The trustee’s argument ignores the plain language of G. L. c. 40B, § 21, which provides that persons “aggrieved by the issuance of a comprehensive permit. . . may appeal to the court as provided in section seventeen of chapter forty A” (emphasis added). As the judge below correctly noted, this unambiguous legislative directive disposes of the trustee’s argument.

Furthermore, we see no conflict between a policy geared toward overcoming local objection to low income housing and a rule of standing that limits the right to appeal from the grant of a permit. We therefore agree with the judge that the same standing requirements apply to appeals under G. L. c. 40A and G. L. c. 40B appeals.

2. Rebuttal of presumptive standing. In Marashlian v. Zoning Bd. of Appeals of Newburyport, 421 Mass. 719, 721 (1996), we stated:

“Abutters . . . enjoy a rebuttable presumption they are ‘persons aggrieved.’ ... If standing is challenged, the jurisdictional question is decided on ‘all the evidence with no benefit to tile plaintiffs from the presumption.’ ... A review of standing based on ‘all the evidence’ does not require that the factfinder ultimately find a plaintiff’s al*554legations meritorious. To do so would be to deny standing, after the fact, to any unsuccessful plaintiff. Rather, the plaintiff must put forth credible evidence to substantiate his allegations. In this context, standing becomes, then, essentially a question of fact for the trial judge.” (Citation omitted.)

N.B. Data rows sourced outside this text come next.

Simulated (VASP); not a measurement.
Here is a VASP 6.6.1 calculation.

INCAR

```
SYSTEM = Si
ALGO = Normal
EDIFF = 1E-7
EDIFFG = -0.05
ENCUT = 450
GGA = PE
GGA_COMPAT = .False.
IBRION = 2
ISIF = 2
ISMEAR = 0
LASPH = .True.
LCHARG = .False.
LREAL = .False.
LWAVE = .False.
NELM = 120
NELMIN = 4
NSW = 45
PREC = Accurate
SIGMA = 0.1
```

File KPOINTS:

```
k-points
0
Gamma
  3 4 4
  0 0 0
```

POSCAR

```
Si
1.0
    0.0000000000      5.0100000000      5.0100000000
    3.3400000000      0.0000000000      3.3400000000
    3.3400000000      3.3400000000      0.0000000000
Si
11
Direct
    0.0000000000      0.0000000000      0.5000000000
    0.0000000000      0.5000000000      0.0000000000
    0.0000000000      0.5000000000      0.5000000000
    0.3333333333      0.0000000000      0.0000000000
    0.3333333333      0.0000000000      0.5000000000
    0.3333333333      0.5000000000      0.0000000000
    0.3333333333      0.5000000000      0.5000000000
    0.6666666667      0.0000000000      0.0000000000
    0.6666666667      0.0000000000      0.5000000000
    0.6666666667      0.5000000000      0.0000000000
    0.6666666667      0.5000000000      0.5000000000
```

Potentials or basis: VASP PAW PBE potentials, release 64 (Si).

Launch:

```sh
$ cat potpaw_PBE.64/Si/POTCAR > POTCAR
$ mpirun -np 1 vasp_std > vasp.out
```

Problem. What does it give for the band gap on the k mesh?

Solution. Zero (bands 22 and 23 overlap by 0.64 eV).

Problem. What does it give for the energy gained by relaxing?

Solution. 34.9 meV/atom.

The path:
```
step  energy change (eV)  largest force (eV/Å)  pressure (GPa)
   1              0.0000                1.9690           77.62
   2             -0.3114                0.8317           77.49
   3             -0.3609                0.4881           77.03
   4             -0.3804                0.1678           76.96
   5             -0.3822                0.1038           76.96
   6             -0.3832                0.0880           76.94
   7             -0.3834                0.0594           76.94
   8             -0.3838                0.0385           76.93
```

The trustee argues that the defendants presented no evidence to rebut his presumptive, standing and, accordingly, the judge erred in ruling that he was not an “aggrieved” party under G. L. c. 40A, § 17. But the judge ruled that the trustee’s deposition testimony failed to show that the proposed project will impair any interests of the trustee that are protected by the zoning law. Thus, the defendants have rebutted the trustee’s presumption of standing and the trustee has failed to offer any evidence of “a plausible claim of a definite violation of a private right, a private property interest, or a private legal interest” necessary to challenge the permit at issue. Harvard Square Defense Fund, Inc. v. Planning Bd. of Cambridge, 27 Mass. App. Ct. 491, 493 (1989).

For example, the complaint alleges that the defendants’ permit application proposal (1) fails to consider whether the proposed housing would suit the neighborhood scheme generally; (2) may not “provide for the highest and best use of the taxpayers’ Public Lands and Public Funds”; (3) lacks exploration of other potential low income housing solutions; and (4) does not conform to the layout of the local neighborhood. To the extent that these allegations aver any injury, the injury inures only to the detriment of the community at large, and not to the trustee specifically. Although the trustee also alleged that the proposed project would “eliminate^ the option to provide any additional parking or access” to a local playing field, neither his complaint nor his deposition testimony indicates that the proposed project would take away parking to which he was legally entitled. Instead, he alleges only that the project may someday limit the community’s ability to gain access to and to park by the playing field.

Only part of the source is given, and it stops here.